Adjusted Monetary Base – April 2, 2015

Every so often, I like to look at the adjusted monetary base.  It is really the one thing that the Fed most directly controls.  It is a reflection of monetary inflation, but not necessarily a reflection of money in circulation.

You can view the latest chart here.

The monetary base has been up and down a bit, but basically hanging around the 4 trillion dollar level.  There are always going to be little ups and downs because of maturing debt that needs to be rolled over.

The monetary base is consistent with Fed policy right now.  The Fed ended QE3, or whatever you want to call it, back at the end of October 2014.  It now has a policy of stable money, at least for now.

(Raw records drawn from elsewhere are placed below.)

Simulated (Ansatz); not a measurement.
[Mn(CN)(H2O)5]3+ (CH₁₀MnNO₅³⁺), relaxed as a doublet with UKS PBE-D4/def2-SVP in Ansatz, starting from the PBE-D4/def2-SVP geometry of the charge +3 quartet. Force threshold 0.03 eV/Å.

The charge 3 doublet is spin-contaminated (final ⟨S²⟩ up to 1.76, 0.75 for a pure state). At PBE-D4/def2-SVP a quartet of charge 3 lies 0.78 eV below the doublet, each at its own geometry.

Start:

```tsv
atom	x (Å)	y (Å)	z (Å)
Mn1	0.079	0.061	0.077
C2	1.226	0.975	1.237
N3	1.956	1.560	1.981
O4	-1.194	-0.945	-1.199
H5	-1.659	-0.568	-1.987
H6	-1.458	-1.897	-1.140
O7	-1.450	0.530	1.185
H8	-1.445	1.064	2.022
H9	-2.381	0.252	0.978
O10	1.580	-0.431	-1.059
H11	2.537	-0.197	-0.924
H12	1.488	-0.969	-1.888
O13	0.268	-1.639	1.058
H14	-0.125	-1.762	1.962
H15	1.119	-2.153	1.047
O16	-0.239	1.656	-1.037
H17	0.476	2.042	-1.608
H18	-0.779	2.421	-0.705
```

Meanwhile, excess reserves held by depository institutions have also seemed to level off.  The chart for excess reserves over the last 7 years has basically mimicked that of the monetary base.  They have gone up and leveled off in tandem.

This is why the monetary base is not an accurate reflection of the money in circulation.  Much of the new money created by the Fed over the last 7 years has not been lent out by banks.  It is sitting there “earning” 0.25% interest with the Fed.

This has helped keep a lid on price inflation.  If all of this new money had been lent by banks to the legal limit, then we likely would have seen an explosion in price inflation.

This is also a big reason on why the federal funds rate has meant little over the last several years.  Banks do not need to borrow overnight money if they are already above the mandated reserve requirements.

The federal funds rate also doesn’t matter much because it is not dictating Fed policy.  The Fed is now telling us directly in the FOMC statements if is expanding the monetary base.  Over the last 5 months, it has been the Fed’s policy to keep a level monetary base by just rolling over maturing debt.

I am a believer in the Austrian Business Cycle Theory.  When there is an artificial boom and the central bank does not continue to provide loose money, then it will eventually expose the malinvestments and lead to something of a bust.  So if the Fed keeps its current policy, then I do expect a recession to hit at some point.  I think a lower stock market will probably lead the way.

The most interesting aspect will be when we actually do hit the next bump in the road.  Will the Fed keep a tight money policy or will it go back to another round of QE?  My bet is on the latter.